He's also right about the film 'the age of stupid' that is a film that should have been released years ago and is now as out of date as Hutton. That kind of scare motivating of waving sea level graphs and expecting people to take action is in the past. Those that haven't been scared into action by now are never going to listen to this. This is mostly because at the same time people were told 'but all we have to do is change a few lightbulbs, do our recycling and build a few wind turbines' and it just didn't add up. Instinctively they knew that either it wasn't that bad or, if it was, this wasn't a solution - either way they were being lied to and, quite reasonably, preferred to continue with what they were doing.

The lack of action on climate change is because we haven't actually asked for it. I'm convinced that if we're straight with people about the threat, the big changes needed and the massive opportunities to make a better world at the same time we'll see a huge change, and even if we don't it'll be forced on us soon enough by the end of cheap energy.

The real activity is now to offer everyone a reasonably smooth transtion to completely new society that has to come anyway, while a few people do what they can to prepare for it to happen as painlessly as possible when we are ineviatably forced to.
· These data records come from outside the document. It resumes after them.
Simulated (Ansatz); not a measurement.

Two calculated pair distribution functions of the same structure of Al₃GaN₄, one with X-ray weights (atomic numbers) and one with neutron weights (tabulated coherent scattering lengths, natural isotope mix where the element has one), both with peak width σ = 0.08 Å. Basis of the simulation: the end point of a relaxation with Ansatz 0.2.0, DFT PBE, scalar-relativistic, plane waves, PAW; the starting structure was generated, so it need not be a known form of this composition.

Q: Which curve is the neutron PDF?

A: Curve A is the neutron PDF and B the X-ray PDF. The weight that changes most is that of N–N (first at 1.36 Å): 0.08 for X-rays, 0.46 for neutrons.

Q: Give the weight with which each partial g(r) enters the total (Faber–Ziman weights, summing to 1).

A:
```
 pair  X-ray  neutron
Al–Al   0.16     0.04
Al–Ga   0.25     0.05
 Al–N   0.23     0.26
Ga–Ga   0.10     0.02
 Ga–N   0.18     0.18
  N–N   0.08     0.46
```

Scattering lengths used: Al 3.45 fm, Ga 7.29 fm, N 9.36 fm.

on a similar note monbiot on plastic bags

police commit hate crimes against protesters

if you were assaulted by police on April1st - why not report it as a hate crime?

" I was verbally abused and physically attacked by members of a large, angry group of armed, masked (mostly) men simply because I was part of a different group. "

http://www.met.police.uk/communities_together/docs/reporting_crime.pdf

report it online here

http://www.met.police.uk/reporting_crime/index.htm

policing protests - routine disdain, impatience and a welcome opportunity for violence without consequence

The release of video showing that Ian Tomlinson was assaulted shortly before he died on April 1st is not at all surprising. The routine aggression, nastiness and assault by almost all officers when policing protests makes it almost certain that anyone on the streets that day would receive such treatment.

Very few of these officers are 'riot cops' these are almost all 'ordinary coppers' who seem to be given some kind of switch that they gladly throw when facing 'protesters' rather than 'real people' that allows this constant disdain and regular assault, even when not actually trying to move people on. It's political policing at the most petty and routine level.

Add to this that those giving the orders clearly have no patience for peaceful protest - at around 7pm on that day they gave the order to violently move the climate camp that had been not just peaceful, but positively carnivalesque. I'm sure these commanders spend loads of time playing 'war games' of violent public order situations facing other coppers dressed up in black hoodies & masks (I bet that's one job where they don't struggle for volunteers) but very little time facing peaceful protesters - after all, where's the fun in that? They must have been so excited in the run-up to April 1st of a chance to try out tactics and scenarios learned at Hendon with impunity and so disappointed with what actually faced them on he day.

In the police it seems that protests are taken as a safe opportunity for junior officers to indulge a, mostly repressed, desire for violence and conflict and senior officers to practice para-military tactics - a dangerous cocktail
I think i've come to terms with using anger at police over-reaction as a motivating factor to build the movement. It's not ideal, i'd prefer it if people were motivated by the urgency of the issues to take direct action. However I think this is actually quite a large jump from 'normal' conciousness. I think a general feeling of disobedience from dissatisfaction with the actions of the state and corporations is a good intermediate stage, and to discover that the police aren't dixon of dock green must surely be something that can help with that move.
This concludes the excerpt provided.